How the sausage is made, part 3: Confessions of a traumatized graphic designer

On the last day of Kuviasungnerk, the College’s winter festival, students strip down to their underwear—or less—and run from Harper Library to Hull Gate (about a quarter of a mile). It’s a classic photo op, and both newspapers and TV stations cover it every year.

But the Polar Bear runners are, by definition, young students (if a professor has ever done it, we are unfortunately unaware) and the University of Chicago Magazine has to maintain a certain standard of decorum. That’s where graphic design comes in.

A former Magazine designer, who asked to remain anonymous out of her own sense of decorum, spoke about the fateful day in 2004 when she was given the Polar Bear Run assignment.


I was asked to hide the unmentionables using Photoshop®. I suppose I could have used digital pixilation, but I decided just to go with black boxes.
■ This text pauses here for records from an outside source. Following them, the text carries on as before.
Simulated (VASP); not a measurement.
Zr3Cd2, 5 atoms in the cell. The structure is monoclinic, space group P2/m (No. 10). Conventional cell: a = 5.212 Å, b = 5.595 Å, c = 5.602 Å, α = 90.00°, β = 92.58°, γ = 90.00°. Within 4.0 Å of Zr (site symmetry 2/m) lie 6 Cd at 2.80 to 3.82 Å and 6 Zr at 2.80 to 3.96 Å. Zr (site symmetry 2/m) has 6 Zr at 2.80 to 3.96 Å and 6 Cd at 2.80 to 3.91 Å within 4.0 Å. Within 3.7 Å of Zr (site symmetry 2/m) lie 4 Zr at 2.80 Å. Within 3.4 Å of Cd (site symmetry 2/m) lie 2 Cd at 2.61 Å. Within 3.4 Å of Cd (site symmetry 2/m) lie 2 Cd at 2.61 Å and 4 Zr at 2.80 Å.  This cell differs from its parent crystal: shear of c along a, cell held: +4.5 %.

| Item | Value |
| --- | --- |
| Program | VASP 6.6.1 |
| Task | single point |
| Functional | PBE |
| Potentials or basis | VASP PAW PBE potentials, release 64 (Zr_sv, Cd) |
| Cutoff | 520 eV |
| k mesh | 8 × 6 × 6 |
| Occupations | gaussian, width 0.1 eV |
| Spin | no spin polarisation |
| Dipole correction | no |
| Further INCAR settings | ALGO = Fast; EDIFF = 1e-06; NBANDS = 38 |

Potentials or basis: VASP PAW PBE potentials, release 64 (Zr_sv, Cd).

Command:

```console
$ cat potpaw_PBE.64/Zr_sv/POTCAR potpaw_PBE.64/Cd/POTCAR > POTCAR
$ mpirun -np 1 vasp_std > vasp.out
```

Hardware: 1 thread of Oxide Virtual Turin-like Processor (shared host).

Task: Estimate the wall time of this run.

It raised all kinds of difficult aesthetic and ethical questions, though. Do I go with a dainty black box? In that case, what does that imply about the size of what I’m hiding? So in the end I decided to go with gratuitously large boxes.

If you look at the photos, they just look terrible. They look like a CIA document released under the Freedom of Information Act. It’s not done artfully at all.

And you know, graphic designers don’t have petite monitors. We have huge screens so we can see everything. It was definitely a case of NSFW (not safe for work), except that it was my work. I hope I’ll never have to do it again.